The museum is located close to Bethnal Green and Cambridge Heath tube stations; we got the tube to Bethnal Green and it took us about 10 minutes to get there. If driving to the museum, parking can be arranged for visitors with special needs; there is some parking close by but its limited. The museum is easy to find as it's a large building on a main road and clearly signposted. Once we got there, there is a large paved entrance area with a garden and metal gates separating the museum from the pavement.
--The museum and exhibits--
On entering the museum, there is a large display inside a cabinet with dolls and bears from different eras and an open display retelling a story.
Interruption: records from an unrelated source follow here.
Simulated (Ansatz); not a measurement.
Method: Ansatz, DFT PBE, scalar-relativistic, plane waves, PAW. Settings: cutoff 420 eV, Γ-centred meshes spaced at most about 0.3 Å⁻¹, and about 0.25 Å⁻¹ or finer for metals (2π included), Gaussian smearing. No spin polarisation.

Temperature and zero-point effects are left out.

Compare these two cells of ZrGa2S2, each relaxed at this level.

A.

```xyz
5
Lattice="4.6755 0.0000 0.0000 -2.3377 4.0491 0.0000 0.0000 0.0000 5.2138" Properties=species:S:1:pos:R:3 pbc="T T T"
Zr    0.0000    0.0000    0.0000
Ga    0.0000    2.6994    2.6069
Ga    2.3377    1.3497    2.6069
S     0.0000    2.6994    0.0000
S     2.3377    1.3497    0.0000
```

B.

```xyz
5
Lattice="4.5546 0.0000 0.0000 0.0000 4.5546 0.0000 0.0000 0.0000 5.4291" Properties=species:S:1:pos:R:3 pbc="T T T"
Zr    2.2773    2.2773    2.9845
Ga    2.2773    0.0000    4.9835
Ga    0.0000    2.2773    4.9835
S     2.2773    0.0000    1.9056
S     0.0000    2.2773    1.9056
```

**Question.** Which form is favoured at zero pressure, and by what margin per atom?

Visitors then go straight into the museum which has a shop and then straight ahead the large open café which sells teas coffees, drinks and snacks. As expected this was very busy! The structure of the museum is very open plan with a ground floor, mezzanine level and first floor and one thing I noticed immediately was the beautiful fish scale pattern marble floor which was apparently laid by female inmates of Woking Gaol.
The exhibits in the museum were originally from the Great Exhibition (namely, Food and Animal Products,) South Kensington collections and a loan of 18th century French art. As time passed, members of the Royal family began to house their gifts at Bethnal Green, so it was not originally intended to a museum of childhood. It didn't become a museum of childhood until 1974, so it is incredible that it now has more than 4.5 million exhibits from 1600s to the present day in 145 galleries.
Many of the exhibits are housed in glass cases, usually covering themes such as Superheroes, dolls houses, and clothes. Each glass case has an explanation of what is inside the case and because there are several objects in each case there is plenty to look at and comment on. Because of our age, Himself and I were especially liking the toys from the 70s, and it was nice to reminisce and try to remember the names of some of the tv characters and the toys we used to play with. There are some incredible dolls houses, which Little Miss enjoyed looking at.
Walking along the two upper levels and there is plenty to interest visitors, such as the sensory area, dressing up area, sand pit, games area and if anyone wants a rest, there are comfy seats and quiet areas dotted about.
One of my favourites was the fairytale area. Here visitors walk through different rooms depicting various fairytales and inside the different rooms are dressing up clothes and artefacts so that children can act out fairytales. There is also an area with interactive optical illusion displays and a magic exhibition as well as a puppet theatre.
Address: Cambridge Heath Road London E2 9PA
E mail: email@example.com
Open 10.00-17.45 Monday-Sunday (last admission 17.30)
Closed 24, 25 and 26 December and 1 January every year
This is a very interesting museum with lots to look at and talk about. There is plenty for children to do and one of the things I liked were the quiet areas and the games area where games were set out on tables ready for children to play.
Admission to the museum is free, drinks in the café aren't ridiculously expensive and there is a picnic area on a lower level so families can bring in their own food if they want a free day out.
A recommended museum for anyone to visit if in the area.